Friday, November 14, 2014

Let Me Add A Fourth Theory

Mark Blumenthal and Ariel Edwards-Levy have an article up over at Huffpost Pollster wherein they discuss three theories for why polls underestimated the GOP. It’s worthy of reading.

You had to know a “however” was coming, did you not?

I have another theory to throw into the mix, and it is a theory I feel really good about believing is true. Without further ado, let me throw it out there.

The theory is that polls, at any point in time, are not measurements of what will happen, but rather are measurements of what the parties have to work with.

The parties spend a good amount of money on “get out the vote” (GOTV) activities. Some of these activities (voter contacts to spur interest, drives to register voters and/or request absentee ballots) start weeks before the election, and to some extent will get reflected in polls as they are ongoing. However, the late pushes to ensure the absentee ballots yet to be returned, and the Election Day efforts to get people to the polls, happen after most polls have been conducted.

It seems obvious to me that these operations must be capable of "moving the needle", or else the campaigns would not spend time, effort, and money on them.

Further, there is nothing that says that the parties will perform equally well in their respective efforts. In fact, it seems to me to be patently obvious that there will be times where, through skill of leadership and especially through advances in information technology, one party will improve from one election to another more than the other, that at times a party will develop an edge in this regard that can last a cycle or two, and that when that has happened it is inevitable that the other party will eventually catch up.

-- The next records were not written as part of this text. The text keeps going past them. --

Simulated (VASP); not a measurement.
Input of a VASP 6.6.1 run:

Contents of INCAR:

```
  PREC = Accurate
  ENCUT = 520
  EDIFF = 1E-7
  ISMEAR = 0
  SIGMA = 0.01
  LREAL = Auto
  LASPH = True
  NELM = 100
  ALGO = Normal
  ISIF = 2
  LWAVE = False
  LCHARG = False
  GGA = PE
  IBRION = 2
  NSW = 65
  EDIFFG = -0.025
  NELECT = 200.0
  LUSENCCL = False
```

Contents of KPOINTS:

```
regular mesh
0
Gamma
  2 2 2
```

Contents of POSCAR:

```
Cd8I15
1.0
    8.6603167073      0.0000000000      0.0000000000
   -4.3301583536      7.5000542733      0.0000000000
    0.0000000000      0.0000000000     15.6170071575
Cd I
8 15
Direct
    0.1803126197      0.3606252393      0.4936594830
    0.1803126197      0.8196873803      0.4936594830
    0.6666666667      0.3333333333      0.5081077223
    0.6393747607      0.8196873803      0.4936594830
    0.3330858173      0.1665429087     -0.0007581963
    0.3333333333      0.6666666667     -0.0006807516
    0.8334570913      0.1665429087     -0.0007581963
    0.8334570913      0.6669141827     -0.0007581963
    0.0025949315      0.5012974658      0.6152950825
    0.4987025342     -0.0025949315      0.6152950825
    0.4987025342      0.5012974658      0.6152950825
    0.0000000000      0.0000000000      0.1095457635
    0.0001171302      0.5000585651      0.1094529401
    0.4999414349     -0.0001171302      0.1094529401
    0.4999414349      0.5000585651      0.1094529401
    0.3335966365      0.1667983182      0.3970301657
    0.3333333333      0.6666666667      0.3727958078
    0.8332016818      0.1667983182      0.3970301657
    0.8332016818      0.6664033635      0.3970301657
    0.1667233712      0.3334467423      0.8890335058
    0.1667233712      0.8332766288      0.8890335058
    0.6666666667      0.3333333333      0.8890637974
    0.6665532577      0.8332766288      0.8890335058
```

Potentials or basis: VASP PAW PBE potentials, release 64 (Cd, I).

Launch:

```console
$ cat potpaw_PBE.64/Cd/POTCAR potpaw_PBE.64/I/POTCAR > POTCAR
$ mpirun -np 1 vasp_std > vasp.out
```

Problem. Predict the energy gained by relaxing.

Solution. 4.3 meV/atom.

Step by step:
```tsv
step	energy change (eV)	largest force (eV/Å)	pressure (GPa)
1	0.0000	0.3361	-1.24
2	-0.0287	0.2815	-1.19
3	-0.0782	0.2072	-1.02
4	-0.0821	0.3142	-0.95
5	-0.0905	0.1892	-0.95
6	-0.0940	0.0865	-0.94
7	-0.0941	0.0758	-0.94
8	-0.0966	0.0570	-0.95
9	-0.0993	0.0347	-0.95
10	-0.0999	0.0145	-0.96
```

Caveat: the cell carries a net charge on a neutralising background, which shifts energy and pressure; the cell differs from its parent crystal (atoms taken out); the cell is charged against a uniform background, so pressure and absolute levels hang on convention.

That dynamic, if my theory is correct, would play out such that in some years, we would see the Democrats outperform the polls, being better at converting their potential voters into actual voters at the end of the campaign than the likely voter screens in polls ‘assumed’ due to the methodology involved. In other years, the same would be true with Republicans. We might even see, for a few years in a row, the same party outperforming the polls, until such a time as the other “ups their game” - and if pollsters had adjusted their models and/or methodologies to try and rectify widespread misses, a party just drawing even would subsequently outperform the polls in a widespread fashion.

We might even see it look like it does in the chart Nate Silver presented here.

We also might see the effects be really big in some states, where field operations had changed more from election to election than in other states. As happened this year.

That the Democrats had developed an edge in micro-targeting and GOTV over several election cycles is broadly assumed to be true. Republicans spent a lot on ORCA, a software system designed to close that gap, but it failed to function on Election Day in 2012. This year, there were instead stories about how the GOP had developed a much improved system.

As Silver wrote in the article linked above, “The polls may be biased again in 2016; we just won’t know much about the direction of it until votes have been cast and counted.” I agree wholeheartedly. However, I suspect this has a lot to do with the fact that polls are measuring attitudes and opinions of people, and can never measure the relative efficiency of the respective ground games at the end. That plays out, to a large extent, after the polling is done. If all of the effects of the relative strengths of voter mobilization efforts will be captured in pre-election polling, then my theory is bunk. However, it seems clear to me, since those efforts continue until the balloting stops, and are actually quite different in mechanics at the very end, that pre-election polls cannot ever truly measure it.